Systems with many degrees of freedom are notoriously hard to grasp intuitively

as well as capture mathematically. Thermodynamics and statistical mechanics

ideas allowed for a leap in the understanding of such complex systems at equilibrium

over a century ago. Despite this success, little is known when our system

is taken out of equilibrium. Moreover, most of the knowledge concentrates on

system driven slightly out of equilibrium.

In the last 15 years, the macroscopic fluctuation theory was shown to be a

successful description of out of equilibrium diffusive systems. It was shown to

successfully capture the behavior of the few solvable models in the field. In this

Thesis, I will focus on the study of two properties of diffusive boundary driven

systems within the scope of the macroscopic fluctuation theory.

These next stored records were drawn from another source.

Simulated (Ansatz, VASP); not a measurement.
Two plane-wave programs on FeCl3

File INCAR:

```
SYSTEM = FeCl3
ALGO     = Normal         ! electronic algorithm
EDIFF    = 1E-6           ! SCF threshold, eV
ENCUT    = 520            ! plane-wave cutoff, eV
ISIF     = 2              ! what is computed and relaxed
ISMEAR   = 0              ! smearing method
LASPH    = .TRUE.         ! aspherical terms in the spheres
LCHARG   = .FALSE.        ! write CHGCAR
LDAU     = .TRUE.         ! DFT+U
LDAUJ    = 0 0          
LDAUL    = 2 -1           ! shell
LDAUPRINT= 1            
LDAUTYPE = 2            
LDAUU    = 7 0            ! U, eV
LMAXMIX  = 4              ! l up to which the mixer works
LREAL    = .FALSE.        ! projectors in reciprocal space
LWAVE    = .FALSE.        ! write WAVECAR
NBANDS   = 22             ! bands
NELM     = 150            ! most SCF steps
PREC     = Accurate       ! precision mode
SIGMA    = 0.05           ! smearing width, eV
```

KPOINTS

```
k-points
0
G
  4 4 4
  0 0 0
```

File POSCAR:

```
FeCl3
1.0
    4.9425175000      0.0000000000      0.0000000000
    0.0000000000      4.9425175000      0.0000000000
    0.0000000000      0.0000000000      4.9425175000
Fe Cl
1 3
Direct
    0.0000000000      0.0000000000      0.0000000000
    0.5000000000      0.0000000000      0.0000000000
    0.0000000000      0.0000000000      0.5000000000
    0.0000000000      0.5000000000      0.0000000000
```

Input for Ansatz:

The first, current fluctuations, allows intuitive understanding of the physics

governing the system through the noise statistics of the steady state. Generally,

calculating the current fluctuations is hard. However, a clever guess, known

as the additivity principle, allows to obtain analytically an expression for the

current fluctuations. This Thesis presents a sufficient and necessary condition

for the validity of the additivity principle guess. Moreover, assuming the validity

of the additivity principle, the universality of current fluctuations is shown for

systems of arbitrary geometry.

The second property discussed is the density correlations. While in equilibrium

- away from a phase transition, correlation functions are known to decay

exponentially, for systems driven out of equilibrium, correlation functions are

generically long ranged. Using known results for diffusive classical systems, it is

shown that transport in disordered quantum systems can also be studied using

the macroscopic fluctuation theory. Moreover, an exact correspondence between

classical processes and some quantum processes is found.